Hi,
Yes, I agree it is not an easy issue. Index all languages with the
appropriate char filter, tokenizer and filters for each language is not
possible without new text type and new analyzer development.
If you plan to index up to 10 different languages, I suggest one text
field per language or one index per language.
One field for all language can be interesting if you plan to index a lot
of different languages in the same index. In this case, have one field
per language (text_en, text_fr, ...) can be complicated if you want the
user be able in one query to retrieve documents in any languages. The
query will be complex if you have 50 different languages (text_en:... OR
text_fr:... OR ...).
In order to achieve this you will need to developp a specific analyzer.

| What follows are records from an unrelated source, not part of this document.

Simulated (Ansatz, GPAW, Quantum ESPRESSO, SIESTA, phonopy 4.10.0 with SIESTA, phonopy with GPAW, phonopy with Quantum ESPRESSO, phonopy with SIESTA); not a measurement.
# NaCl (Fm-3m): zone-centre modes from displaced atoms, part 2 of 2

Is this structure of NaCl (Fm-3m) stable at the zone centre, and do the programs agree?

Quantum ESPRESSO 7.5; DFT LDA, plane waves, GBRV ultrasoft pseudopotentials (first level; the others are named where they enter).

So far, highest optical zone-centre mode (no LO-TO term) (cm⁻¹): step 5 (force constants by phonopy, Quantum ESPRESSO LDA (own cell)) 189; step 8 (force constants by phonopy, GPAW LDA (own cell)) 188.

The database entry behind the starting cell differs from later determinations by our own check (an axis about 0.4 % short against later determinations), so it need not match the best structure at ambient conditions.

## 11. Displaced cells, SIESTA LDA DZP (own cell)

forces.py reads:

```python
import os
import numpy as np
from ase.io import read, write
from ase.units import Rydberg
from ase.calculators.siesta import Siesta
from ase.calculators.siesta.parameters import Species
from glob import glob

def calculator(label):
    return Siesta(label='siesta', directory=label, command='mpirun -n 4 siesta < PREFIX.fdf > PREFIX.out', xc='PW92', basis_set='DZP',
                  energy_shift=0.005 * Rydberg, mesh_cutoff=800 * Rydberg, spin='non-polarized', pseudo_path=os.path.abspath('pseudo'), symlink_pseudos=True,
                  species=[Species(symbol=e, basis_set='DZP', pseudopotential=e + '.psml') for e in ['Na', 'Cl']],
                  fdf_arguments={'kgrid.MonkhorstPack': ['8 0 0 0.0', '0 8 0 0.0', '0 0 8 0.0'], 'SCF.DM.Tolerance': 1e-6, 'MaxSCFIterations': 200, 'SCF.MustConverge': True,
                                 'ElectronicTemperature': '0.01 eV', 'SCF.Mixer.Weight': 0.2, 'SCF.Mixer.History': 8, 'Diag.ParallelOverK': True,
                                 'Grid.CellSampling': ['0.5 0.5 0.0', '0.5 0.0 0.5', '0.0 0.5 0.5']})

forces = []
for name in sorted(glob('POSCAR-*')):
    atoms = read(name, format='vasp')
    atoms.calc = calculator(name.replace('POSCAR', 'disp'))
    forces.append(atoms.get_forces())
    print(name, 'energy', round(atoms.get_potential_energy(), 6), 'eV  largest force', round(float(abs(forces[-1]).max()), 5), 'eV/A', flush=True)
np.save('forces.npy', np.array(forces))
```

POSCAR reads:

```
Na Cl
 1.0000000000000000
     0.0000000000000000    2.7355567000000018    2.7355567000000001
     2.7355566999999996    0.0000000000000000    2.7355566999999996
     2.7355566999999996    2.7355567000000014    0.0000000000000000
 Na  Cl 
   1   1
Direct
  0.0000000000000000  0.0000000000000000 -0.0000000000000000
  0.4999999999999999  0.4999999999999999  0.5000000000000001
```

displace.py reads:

This analyzer will be in charge of use correct char filter, tokenizer
and filters for the language of the document. You will need a
configurable analyzer in order to change specific languages setting
(enable stemming or not, chose a specific stopwords file, ...).
I did this several years ago for solr 1.4.1. This is still working for
solr 3.x. The default of this analyzer is that all language settings are
hard coded (tokenizer, filters, stopwords, ..). With Solr 4.0, the
analyzer do not work anymore. I decided to redevelop it in order to be
able to configure all languages settings in a external configuration
file and have nothing hardcoded.
I had to develop the analyzer but also a field type.
The main issue is in fact that the analyzer is not aware of the values
in other fields. So it is not possible to use an other field in order to
specify the content language. The only way I found is to start content
with a specific char sequence : [en]... or [fr]...
The analyzer needs to know the language of the query too. So query
criteria for the multilingual field have to include the specific char
sequence : [en]...
If you are interested by this work, let me know.
If someone knows how to provide to the analyzer the content language a
index time or the query language at query time in an other way I did, I
am interested :).
Regards.
Dominique
Le 05/04/12 23:36, Erick Erickson a écrit :
This is really difficult to imagine working well. Even if you
do choose the appropriate analysis chain (and it must
be a chain here), and manage to appropriately tokenize
for each language, what happens at query time?
How do you expect to get matches on, say, Ukranian when
the tokens of the query are in Erse?
This feels like an XY problem, can you explain at a
higher level what your requirements are?
Best
Erick
On Wed, Apr 4, 2012 at 8:29 AM, Prakashganesh, Prabhu
<prabhu.prakashgan...@dowjones.com> wrote:
Hi,
I have documents in different languages and I want to choose the
tokenizer to use for a document based on the language of the document. The
language of the document is already known and is indexed in a field. What I
want to do is when I index the text in the document, I want to choose the
tokenizer to use based on the value of the language field. I want to use one
field for the text in the document (defining multiple fields for each language
is not an option). It seems like I can define a tokenizer for a field, so I
guess what I need to do is to write a custom tokenizer that looks at the
language field value of the document and calls the appropriate tokenizer for
that language (e.g. StandardTokenizer for English, CJKTokenizer for CJK
languages etc..). From whatever I have read, it seems quite straight forward to
write a custom tokenizer, but how would this custom tokenizer know the language
of the document? Is there some way I can pass in this value to the tokenizer?
Or is there some way the tokenizer will have access to other fields in the
document?. Would be really helpful if someone can provide an answer
Thanks
Prabhu